Step 4: Combine All Dataframes
final_df = pd.concat(combined_data, ignore_index=True)
This concatenates all dataframes in combined_data
into a single dataframe named final_df
.
The parameter ignore_index=True
resets the row indices to create a continuous index across all merged data.
Step 5: Save Combined Data to Excel
final_df.to_excel("all_combined.xlsx", sheet_name="Merged_Data", index=False, engine="xlsxwriter")
Explanation:
- The final merged dataset is written to a single Excel file named
all_combined.xlsx
. - The parameter
sheet_name="Merged_Data"
specifies the worksheet name. - The
xlsxwriter
engine ensures faster and reliable writing performance. index=False
prevents pandas from writing row indices to the file.
Result:
- All
.csv
and.xlsx
files are merged into one Excel sheet. - A new column,
source_file
, identifies the origin of each record. - The process executes quickly due to the
pyarrow
reading engine.
5. Converting Combined Data to Parquet Format for Faster Access
While Excel files are human-readable, they are not the most efficient for large-scale analytical work.

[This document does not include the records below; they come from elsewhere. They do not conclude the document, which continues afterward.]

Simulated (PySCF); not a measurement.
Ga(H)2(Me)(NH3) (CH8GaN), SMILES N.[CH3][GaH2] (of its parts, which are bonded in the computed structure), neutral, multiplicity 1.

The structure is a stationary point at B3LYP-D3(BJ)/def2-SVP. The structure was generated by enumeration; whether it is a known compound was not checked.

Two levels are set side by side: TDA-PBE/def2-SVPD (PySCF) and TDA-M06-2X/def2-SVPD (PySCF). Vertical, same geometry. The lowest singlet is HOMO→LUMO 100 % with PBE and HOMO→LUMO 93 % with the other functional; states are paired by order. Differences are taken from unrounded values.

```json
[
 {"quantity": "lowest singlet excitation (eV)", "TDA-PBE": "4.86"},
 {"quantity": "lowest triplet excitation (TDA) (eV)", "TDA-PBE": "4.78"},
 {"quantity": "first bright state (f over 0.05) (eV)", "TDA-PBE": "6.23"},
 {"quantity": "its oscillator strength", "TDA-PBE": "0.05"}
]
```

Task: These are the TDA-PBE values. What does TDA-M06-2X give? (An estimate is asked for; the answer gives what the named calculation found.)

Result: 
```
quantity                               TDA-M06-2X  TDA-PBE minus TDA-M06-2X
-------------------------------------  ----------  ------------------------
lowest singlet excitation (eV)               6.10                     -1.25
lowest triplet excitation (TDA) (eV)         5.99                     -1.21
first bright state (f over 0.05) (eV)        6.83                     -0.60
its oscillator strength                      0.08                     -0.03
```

For better performance, the combined dataset can be stored in Parquet format, which is optimized for both speed and compression.
Step 1: Save Data as Parquet
final_df.to_parquet("all_combined.parquet", engine="pyarrow")
This saves the dataframe in a binary, columnar format using Apache Arrow.
Parquet format reduces file size and allows faster read/write operations compared to CSV or Excel.
Step 2: Load Parquet File for Future Use
df = pd.read_parquet("all_combined.parquet", engine="pyarrow")
This loads the saved Parquet file back into pandas almost instantly.
It’s the recommended method when repeatedly accessing large datasets during analysis or model building.
6. Summary
Task | Recommended Engine | Reason |
Read Excel files | pyarrow | Fast and memory-efficient |
Write Excel files | xlsxwriter | Reliable and lightweight for writing |
Read CSV files | pyarrow | Uses vectorized Arrow backend |
Save for future use | pyarrow (Parquet) | Fastest and most space-efficient storage |
7. Key Notes
- The
pyarrow
engine provides the fastest reading performance for both CSV and Excel files. - The
xlsxwriter
engine is used for writing Excel files but cannot read them. - Combining datasets into a single sheet is useful for quick access and unified analysis during pandas practice.
- For continuous use and faster loading, converting to Parquet format is recommended.
- Parquet files are particularly suitable for analytical workloads, machine learning pipelines, and cloud storage.
8. Practical Use Case Example
This workflow is ideal for practice scenarios where:
- Multiple departmental reports exist as separate CSV and Excel files.
- The analyst wants to unify them into a single dataset for aggregation, transformation, and exploratory data analysis in pandas.
- After processing, the result can be saved as either an Excel file for reporting or a Parquet file for performance optimization.
9. Conclusion
Efficiently combining Excel and CSV files into one dataset allows faster experimentation and cleaner data management.
Using the pyarrow
engine ensures optimal speed, while xlsxwriter
provides flexibility for exporting results.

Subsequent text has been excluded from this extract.